One key religious section in Return of the Spirit is Muhsin’s vision in the cowshed, which seems almost a parody of Martin Luther’s revelation in the tower. In this cowshed, which is also the residence of a farm family, Muhsin comes to know the unity of existence and the unified duality of the emotions and logic. When his rival, Mustafa, succumbs to love and tries to decide whether to put his feelings into a letter to his beloved, he becomes a prime example of this notion of al-Hakim (and of others) that the heart and the mind actually reason in different ways. Both are trustworthy guides, no matter how much they appear to contradict each other on the surface. In his vision, Muhsin, by having a feeling of the unity of existence, has had a “feeling of God.” This could be another example of latent Sufism in al-Hakim’s writings, of a secular spiritualism, or of a secular Islamic pantheism, except that al-Hakim cites Dostoyevsky here, taking the passage from a book by Mérejkovsky.
THE FAMILY AS A MICROCOSM OF EGYPT
The novel’s characters, well developed in themselves, also stand for things that form part of the book’s meaning.
Zanuba is criticized for shaving the food budget to spend money instead on magic and charlatans. The Islamic modernist message conveyed through this example is that uneducated women are not the fruit of Islam but a danger to it. Society, and particularly Islamic society, must protect itself by educating women thoroughly in every field.
The scenes contrasting Saniya with her mother show generational change in the outlook of women in Egypt during that period. Saniya is even more strongly contrasted with Zanuba when Zanuba makes a determined effort to attract the attention of Mustafa, the man who will fall in love with Saniya. (Of course, everyone who encounters Saniya falls in love with her.) Saniya is not only beautiful; she is also the representative new woman. She is the second Prisca, the modern Prisca, in al-Hakim’s landmark play, The People of the Cave—which was published the same year as Return of the Spirit—because she is an educated woman. Both Saniya and her mother successfully manipulate the men in their lives, but Saniya has a turn of mind that is the fruit of her education and that allows her to debate with her mother and to guide her intended mate in an appropriate direction. The marriages of the mother and daughter are instructively different. Saniya’s father waited to marry until he had virtually completed his career—until he had made enough money to retire. Saniya marries, for love, a young man she has encountered by chance. Fortunately, money is not in short supply here either.
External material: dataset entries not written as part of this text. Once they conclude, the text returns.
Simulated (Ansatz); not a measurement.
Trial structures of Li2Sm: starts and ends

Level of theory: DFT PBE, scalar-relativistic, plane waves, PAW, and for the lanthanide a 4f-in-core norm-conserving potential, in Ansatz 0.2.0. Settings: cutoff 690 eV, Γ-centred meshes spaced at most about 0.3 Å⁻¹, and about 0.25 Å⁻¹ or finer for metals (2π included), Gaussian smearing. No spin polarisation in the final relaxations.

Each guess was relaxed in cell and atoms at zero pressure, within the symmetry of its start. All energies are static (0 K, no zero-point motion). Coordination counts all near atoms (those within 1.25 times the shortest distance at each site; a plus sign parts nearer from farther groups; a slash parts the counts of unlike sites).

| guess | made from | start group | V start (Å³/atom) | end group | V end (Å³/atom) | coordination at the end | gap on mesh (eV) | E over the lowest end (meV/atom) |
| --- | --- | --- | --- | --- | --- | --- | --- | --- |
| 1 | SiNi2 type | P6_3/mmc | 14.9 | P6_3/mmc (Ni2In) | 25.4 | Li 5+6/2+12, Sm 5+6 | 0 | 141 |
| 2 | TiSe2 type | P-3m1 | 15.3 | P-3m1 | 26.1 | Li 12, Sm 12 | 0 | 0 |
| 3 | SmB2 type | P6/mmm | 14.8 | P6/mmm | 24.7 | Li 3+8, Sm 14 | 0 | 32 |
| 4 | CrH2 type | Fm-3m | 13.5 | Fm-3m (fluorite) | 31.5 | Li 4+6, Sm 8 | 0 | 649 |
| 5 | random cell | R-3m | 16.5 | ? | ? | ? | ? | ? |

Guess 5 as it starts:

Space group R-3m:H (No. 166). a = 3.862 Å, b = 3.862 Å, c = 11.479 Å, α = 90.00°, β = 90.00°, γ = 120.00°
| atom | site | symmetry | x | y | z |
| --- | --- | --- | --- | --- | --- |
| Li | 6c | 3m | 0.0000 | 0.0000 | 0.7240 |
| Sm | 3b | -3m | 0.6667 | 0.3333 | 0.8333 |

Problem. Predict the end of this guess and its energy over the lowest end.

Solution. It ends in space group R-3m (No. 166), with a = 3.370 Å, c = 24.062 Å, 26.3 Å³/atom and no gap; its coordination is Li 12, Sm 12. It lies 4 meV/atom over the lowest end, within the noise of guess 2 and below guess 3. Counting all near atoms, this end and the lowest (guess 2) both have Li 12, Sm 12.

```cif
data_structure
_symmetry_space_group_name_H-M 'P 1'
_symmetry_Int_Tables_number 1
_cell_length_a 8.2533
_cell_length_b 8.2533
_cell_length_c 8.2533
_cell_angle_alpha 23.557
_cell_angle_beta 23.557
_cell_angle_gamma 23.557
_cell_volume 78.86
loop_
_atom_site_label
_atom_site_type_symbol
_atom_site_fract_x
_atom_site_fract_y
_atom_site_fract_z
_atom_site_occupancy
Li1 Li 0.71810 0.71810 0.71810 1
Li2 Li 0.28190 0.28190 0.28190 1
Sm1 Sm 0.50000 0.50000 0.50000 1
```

Of all the characters, Saniya is the most heavily burdened by symbolism, although she is slow to understand her plight. She would be justified in protesting, as King Oedipus did in al-Hakim’s play of the same name, that what happened was the fault of other people casting their fantasies upon her. Saniya is Isis, or a representative of Isis. She is therefore a symbol for woman and for the Egyptian woman as goddess, or vice versa. She is also a symbol for the reawakened spirit of Egypt. Critics have complained that Saniya is not a strong enough character to bear the weight of all this symbolism.28 Without meeting her, without losing our hearts to her, can we believe in her? The symbol gap is, however, an important theme of al-Hakim’s works. In his play that is named for her, for example, Shahrazad pulls out all the stops in an attempt to save not herself but her husband from his obsession with her weighty symbolic baggage. Even Muhsin, in time, realizes that Saniya is less important as a person than as a symbol. Saniya at least has the courage to follow her own course. In this respect she resembles the heroine of E. M. Forster’s Howards End, who expressed her satisfaction with her spiritual compromises.29
Mustafa Bey’s blond mustache and chestnut hair are not accidental details in Return of the Spirit. They suggest that he is partly of Turkish heritage—like Muhsin’s mother (and of course Muhsin too, thanks to his mother). Furthermore, his status is specified by his servant: “He’s one of the gentry.” Blond or not, Mustafa turns out to be a hero parallel to Muhsin. In fact, Return of the Spirit is full of heroes: the entire Egyptian population. Mustafa’s dilemma—whether to sell out to a foreign concern—looks forward to the industrialist-technocrat hero of al-Hakim’s play Tender Hands. In other words, Mustafa is the son of a true Egyptian businessman and has a duty to develop his father’s company and engage in nation building. He needs only Saniya’s encouragement to make this decision. Like Muhsin and his uncles, Mustafa is a sleeping beau awakened by the charming princess Saniya.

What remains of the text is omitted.